Imagine the following situation: you are looking for a job and you find out about a great offer – but as soon as you start the application process, you are supposed to pay 636 Euro just to buy the needed application documents. That is 8 times as much as the minimum wage for an 8-hour day in Germany. How would you react?
This might sound like a crazy and imaginary story, but sadly this is what reality looks like in Ghana. The Ghana Immigration Service, which is part of the national border control, advertised 500 new positions in 2018. However, the application process was anything but ordinary: The state of Ghana decided to sell the above-mentioned application documents, probably in order to boost the economy – one costed 50 Cedi, which amounts to around 10 Euro. It seems totally crazy and absurd considering the minimum wage equals less than 2 Euro per day. Considering our example from the beginning: one application document costed 7 – 8 times as much as the daily minimum wage. If you think nobody bought these documents – you are completely wrong. In total, 84,000 forms were sold! This means 168 aspirants applied for one position. Why is that?

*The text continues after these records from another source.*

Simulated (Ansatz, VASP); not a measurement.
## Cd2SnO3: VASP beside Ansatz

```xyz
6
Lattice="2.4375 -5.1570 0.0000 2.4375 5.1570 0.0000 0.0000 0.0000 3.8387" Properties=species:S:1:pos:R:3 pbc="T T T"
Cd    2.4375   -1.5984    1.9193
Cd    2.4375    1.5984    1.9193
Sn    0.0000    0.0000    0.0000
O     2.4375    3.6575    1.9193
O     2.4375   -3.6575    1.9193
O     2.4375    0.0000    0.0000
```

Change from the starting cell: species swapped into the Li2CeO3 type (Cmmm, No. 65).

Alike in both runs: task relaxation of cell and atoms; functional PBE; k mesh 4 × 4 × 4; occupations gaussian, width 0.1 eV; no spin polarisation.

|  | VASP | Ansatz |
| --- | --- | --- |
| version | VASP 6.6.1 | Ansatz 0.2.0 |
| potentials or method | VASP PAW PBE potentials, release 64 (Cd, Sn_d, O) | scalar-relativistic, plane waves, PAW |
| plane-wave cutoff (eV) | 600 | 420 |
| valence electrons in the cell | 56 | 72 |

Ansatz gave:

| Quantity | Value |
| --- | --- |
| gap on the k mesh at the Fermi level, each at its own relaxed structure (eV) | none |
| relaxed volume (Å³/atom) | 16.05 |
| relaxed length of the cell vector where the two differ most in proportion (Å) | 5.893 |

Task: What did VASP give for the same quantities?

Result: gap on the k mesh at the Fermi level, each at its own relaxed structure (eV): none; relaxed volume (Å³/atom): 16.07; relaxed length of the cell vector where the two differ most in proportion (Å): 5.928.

These numbers are not only shocking but show how desperately Ghanaians are looking for work and to which length they would go, to finally find a good and well-paid job. Especially university graduates and other highly educated people are unemployed and therefore searching for work. Most of them struggle to make a living and are barely surviving with temporary jobs – often for the rest of their lives. This is why the ones who can afford it, are moving abroad.
An example like this gets you thinking. It demonstrates how many people are in desperate need of a regular income. For this exact reason companies like fairafric are extremely important, since we are providing new jobs in Ghana – including employment opportunities for engineers, chemical and food experts and other higher-educated people. And our strategy seems to be working: for every new position we receive numerous applications. It goes without saying that our application documents are free!
Companies like ours, that are investing on-site, are creating a so-called ripple effect. This psychological effect indicates that every action initiates many other incidents, like ripples on the water. A statistic by the World Bank clearly shows that every job in the processing sector of agricultural products, creates another 2,8 jobs in the supply business. This illustrates that our chocolate has a tremendous social impact, with every bar. Something you should always keep in mind while you are enjoying a piece of our delicious chocolate.
Cardboard boxes are wonderful. The sight of perfectly stacked boxes, their slightly dusty smell, the very dry sound that is created by small movements and their rather rough texture which sends vibrations through your fingertips. It is okay, if you do not share our love for cardboard boxes. But have you ever thought about the fact, that without cardboard boxes trading would not be possible? No transportation, no sale and definitely no chocolate Made in Ghana in your hands (and mouths)?! – And just like that cardboard boxes start to become very attractive again!
We admit, until now, cardboard boxes were not part of our everyday thought processes but as soon as we met Safo Ntim, that quickly changed. He opened Ghana’s very first cardboard factory called Fon Packaging which is something we were very excited about. It meant that we can finally source our cardboard boxes directly from Ghana instead of importing them from Europe. Up to that point, there was no factory in Ghana that was able to produce as many cardboard boxes as we need. Let alone one that was able to produce according to the European food safety and quality standards. This is now changing because of Sofa’s company.
Economy factor cardboard
Apparently, the cardboard box industry is the third biggest industry in the world and makes nearly 500 billion US Dollar in sales per year. That seems very logical, since everything we use is packaged in cardboard boxes, whether it was send to a supermarket or directly to our home. Safo Ntim and his son Emanuel saw potential in this business. Originally, Safo imported exercise books but this was very expensive which is why he tried to produce them all by himself. Ever since, he only bought pre-cut paper from different countries and made his own books.
The new concept paid off: the demand for books was very high and even the State of Ghana became his customer. Safo was able to invest even more and his company grew more and more. For this reason, he dared to take the next big step: After realising that there was a lot of potential in the cardboard business, he invested 16 Million US Dollar to open his own cardboard box factory. Because of this huge investment, Safo was able to offer many well equipped and well-paid jobs. His company is successful and continuously growing. At this point, his son is managing the company.
Not only are we receiving our current outer cardboard boxes from him, but we are also currently developing a new packaging for our chocolate bars with him. We would love to obtain those from a producer in Ghana as well because we strongly believe in the positive ripple effect. Particularly, the way our local investments enable employers like Safo and Emanuel to hire more and more workers. On top of that, due to new local suppliers, new producers are likely to enter Ghana, which is an example of another positive effect.
In conclusion we can say: the more fairafric chocolate you eat, the more qualified jobs we can create.